Lisuan LX 7G100 Arrives at 3,300 Yuan, But Its Gaming Results Still Look Like RTX 3060 Class

Lisuan Technology’s LX 7G100 is drawing attention for a reason that is hard to ignore: its price sits close to premium midrange territory, yet its real gaming performance still lands much nearer to RTX 3060 levels. That mismatch makes the card one of the clearest examples of how far China’s homegrown GPU ambitions have come, and how far they still have to go.

Priced at around 3,300 Yuan, the LX 7G100 is being positioned in a range where many buyers would expect something much closer to RTX 5060 Ti-class output. Instead, the card’s behavior in games suggests a product that is still trying to prove it belongs in the mainstream.
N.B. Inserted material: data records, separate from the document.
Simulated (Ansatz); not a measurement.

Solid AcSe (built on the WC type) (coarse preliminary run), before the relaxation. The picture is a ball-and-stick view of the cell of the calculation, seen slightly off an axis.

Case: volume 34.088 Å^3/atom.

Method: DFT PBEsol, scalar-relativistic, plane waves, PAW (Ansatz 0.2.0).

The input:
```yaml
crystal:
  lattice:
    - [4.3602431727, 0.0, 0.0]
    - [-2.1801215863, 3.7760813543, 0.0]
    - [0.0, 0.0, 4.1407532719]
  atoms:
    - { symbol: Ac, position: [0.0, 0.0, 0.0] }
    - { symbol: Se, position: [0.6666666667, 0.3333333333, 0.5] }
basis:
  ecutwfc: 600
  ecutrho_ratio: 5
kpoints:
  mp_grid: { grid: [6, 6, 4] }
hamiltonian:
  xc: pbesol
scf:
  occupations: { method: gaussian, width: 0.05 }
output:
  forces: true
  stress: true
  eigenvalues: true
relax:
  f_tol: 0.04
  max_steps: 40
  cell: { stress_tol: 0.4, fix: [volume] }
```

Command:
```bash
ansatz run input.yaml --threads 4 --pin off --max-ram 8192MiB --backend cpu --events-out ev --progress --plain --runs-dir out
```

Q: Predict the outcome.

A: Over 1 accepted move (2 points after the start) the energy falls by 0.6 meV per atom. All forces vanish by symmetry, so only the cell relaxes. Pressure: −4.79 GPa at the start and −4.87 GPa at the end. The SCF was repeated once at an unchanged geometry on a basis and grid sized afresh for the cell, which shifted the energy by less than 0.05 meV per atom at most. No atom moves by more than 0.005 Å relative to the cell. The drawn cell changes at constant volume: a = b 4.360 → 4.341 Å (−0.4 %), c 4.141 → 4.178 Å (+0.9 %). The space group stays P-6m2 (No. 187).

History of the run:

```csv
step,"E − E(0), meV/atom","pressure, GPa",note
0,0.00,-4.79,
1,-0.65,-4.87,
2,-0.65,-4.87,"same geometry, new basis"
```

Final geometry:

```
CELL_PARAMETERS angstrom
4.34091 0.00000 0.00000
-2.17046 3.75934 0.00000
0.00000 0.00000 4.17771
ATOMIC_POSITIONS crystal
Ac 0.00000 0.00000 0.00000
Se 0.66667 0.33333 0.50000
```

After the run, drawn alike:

Modern specifications, but not a full gaming breakthrough

The LX 7G100 arrives as a Founder Edition model with 12GB of GDDR6 memory. It also includes four DisplayPort 1.4a outputs, with support for HDR 8K 60Hz, which gives it a fairly up-to-date display configuration.

On the software side, Lisuan has put broad API support into place. The card supports DirectX 12, Vulkan 1.3, OpenGL 4.6, and OpenCL 3.0, which shows that the company is aiming at a modern graphics stack rather than a bare-bones launch.

Even so, the hardware list does not translate into class-leading gaming numbers. The gap between technical readiness and actual game performance is still wide, especially at the price the card is asking.

Synthetic scores look better than game results

In 3DMark testing, the LX 7G100 performs around the RTX 3060 level or slightly above it. For a first-generation retail GPU from a company that had to build its hardware, architecture, drivers, and software stack from scratch, that is a meaningful step forward.

The improvement is also notable when compared with Lisuan’s earlier prototype sample from last year, which was only on par with the GTX 660 Ti. That kind of jump suggests the company has made real progress in a relatively short time.

But synthetic benchmarks only tell part of the story. Once actual games enter the picture, the card’s limits become much easier to see.

Game performance stays well behind the price tier

In Cyberpunk 2077 at 1080p with FSR3 Quality, the LX 7G100 reaches an average of 88 fps. That is far below the RTX 4060, which posts 232 fps, and also trails the Intel Arc B580 at 243 fps.

The same pattern appears in other games. In Black Myth: Wukong, the card manages 56 fps, while Forza Horizon 5 comes in at 48 fps even with the graphics preset lowered to Low.

Those numbers make the pricing hard to justify for buyers who are looking only at gaming value. A card selling for 3,300 Yuan but performing like an older mainstream GPU sits in an awkward position, especially when direct rivals in the market are much faster in the same kind of use case.

Software is more stable, but features still lag

One of the more encouraging signs is that many modern games are said to launch and run without frequent crashes. That alone gives the LX 7G100 a more mature debut than earlier attempts from China’s GPU sector.

The comparison with Moore Threads MTT S80 is telling, since that card reportedly needed dozens of driver updates before it became reasonably usable for gaming. Lisuan’s entry appears more stable out of the gate, even if it is not yet polished.

The remaining weaknesses are still obvious. The driver panel is described as very basic, overclocking stability is not consistent, and system monitoring features remain limited. Hardware ray tracing is also absent, with Lisuan saying the feature will arrive on its second-generation GPU instead.

A visible step forward, but not a clear purchase choice

The LX 7G100 shows that China’s local GPU industry is moving beyond experimental hardware and into real retail products. It has broad API support, a stable enough software foundation for many games, and a clear improvement over earlier prototype performance.

Still, the combination of a 3,300 Yuan price tag, RTX 3060-like gaming results, and unfinished feature support leaves it in a difficult spot. For now, the LX 7G100 looks more like proof of progress than a convincing buy for mainstream gamers.